Metro has reported a decent third quarter turnover growth, both on a like-for-like and reported basis, for the company’s first independent results since its split from Metro Group.
Strong growth for Metro Wholesale
Metro’s third quarter turnover grew 4.9 % to 9.3 billion euro, which represents a 2.6 % like-for-like turnover growth and a 2.3 % growth thanks to positive exchange rate fluctuations and acquisition of the French food service company Pro à Pro. Metro performed very well abroad, with a 7 % turnover increase, while German turnover grew almost 1 %. EBIT grew from 68 to 215 million euro and net profit also went up, from 53 to 75 million euro
Third quarter turnover at Metro Wholesale (previously Metro Cash & Carry) grew 6.1 % (2.6 % on a like-for-like basis). Real’s reported turnover grew 0.7 % as the chain experienced a 2.5 % like-for-like turnover growth.
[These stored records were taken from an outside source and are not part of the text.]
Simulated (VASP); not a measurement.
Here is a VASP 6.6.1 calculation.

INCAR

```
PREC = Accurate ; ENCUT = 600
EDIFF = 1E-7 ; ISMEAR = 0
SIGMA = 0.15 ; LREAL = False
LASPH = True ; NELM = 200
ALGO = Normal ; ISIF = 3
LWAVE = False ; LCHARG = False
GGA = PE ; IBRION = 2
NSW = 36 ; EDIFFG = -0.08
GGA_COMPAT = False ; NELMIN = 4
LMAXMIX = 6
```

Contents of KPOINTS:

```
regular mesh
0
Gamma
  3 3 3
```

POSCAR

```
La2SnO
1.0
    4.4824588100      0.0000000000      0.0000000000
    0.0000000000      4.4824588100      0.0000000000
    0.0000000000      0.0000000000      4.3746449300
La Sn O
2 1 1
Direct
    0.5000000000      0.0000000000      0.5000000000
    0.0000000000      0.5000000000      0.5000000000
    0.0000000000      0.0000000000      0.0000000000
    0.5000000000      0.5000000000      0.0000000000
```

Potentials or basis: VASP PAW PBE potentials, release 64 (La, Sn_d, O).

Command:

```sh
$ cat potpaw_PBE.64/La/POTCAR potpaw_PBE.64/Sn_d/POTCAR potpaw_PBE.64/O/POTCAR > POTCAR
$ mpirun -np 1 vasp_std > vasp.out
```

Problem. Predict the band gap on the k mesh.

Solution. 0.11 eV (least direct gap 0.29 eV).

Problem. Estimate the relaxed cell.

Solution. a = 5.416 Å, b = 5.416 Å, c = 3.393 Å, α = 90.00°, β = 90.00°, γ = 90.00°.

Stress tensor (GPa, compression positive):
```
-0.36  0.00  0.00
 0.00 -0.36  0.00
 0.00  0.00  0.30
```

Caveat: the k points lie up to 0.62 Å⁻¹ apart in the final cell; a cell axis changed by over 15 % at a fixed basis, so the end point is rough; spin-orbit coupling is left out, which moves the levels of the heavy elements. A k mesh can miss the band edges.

Spread across the first three quarters, Metro’s like-for-like turnover grew 0.5 % and its overall turnover grew 1.9 % to 27.9 billion euro. EBIT did drop from 942 to 720 million euro, because of one-time Real and Metro Wholesale restructuring costs. The income generated from Metro Cash & Carry Vietnam’s sale in the previous year also impacted those results.
“Strong development”
“METRO has shown a strong operational development in the first quarter that we report on as an independent, stock listed company after the demerger of METRO GROUP”, Metro chairman Olaf Koch said. “The sustainable sales trend shows that we have become more relevant for our customers worldwide, a large proportion of which are restaurateurs.”
Back in July, German Metro Group split into Metro and Ceconomy. The latter includes Media Markt and Saturn. The split should enable both companies to set their own course, allowing for faster growth.